McElhaney v. Thomas
111590
| Kan. | Dec 1, 2017Background
- In 2008, Charles Thomas drove a Ford F-150 over Emma McElhaney’s feet in a high school parking lot; she suffered significant injuries. Thomas admitted negligence; the parties disputed his state of mind (whether he intended to "bump" her).
- McElhaney pleaded both negligence and an intentional tort (battery) and sought to amend to add punitive damages based on testimony she and others would offer that Thomas said he "meant to bump" her.
- The district court denied leave to plead punitive damages and dismissed the intentional tort claim, characterizing the conduct as "horseplay" and concluding Kansas battery requires intent to injure (physical harm).
- The jury awarded McElhaney actual damages on negligence ($46,333); she appealed the adverse rulings on battery and punitive damages (and other claims addressed separately).
- The Kansas Supreme Court affirmed lower-court rulings dismissing negligent entrustment and uninsured-motorist claims, but reversed the dismissal of the battery claim and the denial of punitive-damages leave, holding an intent to cause an offensive contact (e.g., to "bump") suffices for battery and to support punitive damages questions for the jury.
Issues
| Issue | Plaintiff's Argument | Defendant's Argument | Held |
|---|---|---|---|
| Whether battery requires intent to cause physical injury | McElhaney: proof Thomas intended to "bump" her suffices to show the requisite intent for battery | Thomas: intent to bump is not intent to injure; battery requires intent to cause bodily harm | Held: Battery intent can be either intent to cause physical harm or intent to cause an offensive contact (invading personal dignity); intent to "bump" may suffice |
| Whether the district court properly denied leave to plead punitive damages | McElhaney: evidence that Thomas intended to bump supports a probability of prevailing on punitive damages (willful/wanton) | Thomas: pleading and evidence show no intent to injure or malice; punitive claim unsupported | Held: Denial was error—because battery claim survives, plaintiff met threshold probability standard to present punitive claim to jury |
| Whether negligent entrustment claim was barred | McElhaney sought to pursue negligent entrustment against parents | Defendants argued claim precluded by res judicata from prior proceeding | Held: Affirmed—claim precluded by res judicata (Court of Appeals' reasoning adopted) |
| Whether uninsured motorist claim valid against plaintiff's insurer | McElhaney sought UM coverage for Thomas | Insurer showed undisputed facts that Thomas was not uninsured | Held: Affirmed—no entitlement to recover under uninsured motorist coverage as a matter of law |
Key Cases Cited
- Stricklin v. Parsons Stockyard Co., 192 Kan. 360, 388 P.2d 824 (1964) (discussed prior "horseplay"/intent-to-injure language; court disapproved parts of this decision)

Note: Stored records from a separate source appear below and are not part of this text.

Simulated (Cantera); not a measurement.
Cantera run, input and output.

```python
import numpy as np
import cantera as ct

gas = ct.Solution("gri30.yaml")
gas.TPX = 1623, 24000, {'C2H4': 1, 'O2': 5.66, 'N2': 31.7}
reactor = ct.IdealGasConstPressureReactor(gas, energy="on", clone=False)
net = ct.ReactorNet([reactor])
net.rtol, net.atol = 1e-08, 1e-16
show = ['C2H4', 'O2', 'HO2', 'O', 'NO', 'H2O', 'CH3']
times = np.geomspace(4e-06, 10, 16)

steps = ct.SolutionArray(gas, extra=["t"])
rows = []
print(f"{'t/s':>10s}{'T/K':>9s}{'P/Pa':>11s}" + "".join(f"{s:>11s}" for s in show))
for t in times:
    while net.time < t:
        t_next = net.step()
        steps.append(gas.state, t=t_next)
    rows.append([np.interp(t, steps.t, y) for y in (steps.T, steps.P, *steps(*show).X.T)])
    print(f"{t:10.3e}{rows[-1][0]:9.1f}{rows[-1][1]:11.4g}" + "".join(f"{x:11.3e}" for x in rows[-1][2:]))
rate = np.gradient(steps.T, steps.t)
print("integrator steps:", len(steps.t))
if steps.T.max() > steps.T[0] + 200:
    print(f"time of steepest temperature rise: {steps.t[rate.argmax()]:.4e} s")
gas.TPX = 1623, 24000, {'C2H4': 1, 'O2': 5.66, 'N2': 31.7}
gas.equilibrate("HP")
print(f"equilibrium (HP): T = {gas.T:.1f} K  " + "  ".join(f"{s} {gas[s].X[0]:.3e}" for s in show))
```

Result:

- Thomas v. Benchmark Ins. Co., 285 Kan. 918, 179 P.3d 421 (2008) (adopted Restatement intent definitions; discussed intent may be actual or inferred)
- Fusaro v. First Family Mtg. Corp., 257 Kan. 794, 897 P.2d 123 (1995) (standard for district court's threshold determination to allow punitive-damages amendment)
- Rose v. Via Christi Health System, Inc., 276 Kan. 539, 78 P.3d 798 (2003) (plaintiffs cannot recover twice for same actual damages)
- Bowman v. Doherty, 235 Kan. 870, 686 P.2d 112 (1984) (distinctions defining willful and wanton conduct relevant to punitive damages)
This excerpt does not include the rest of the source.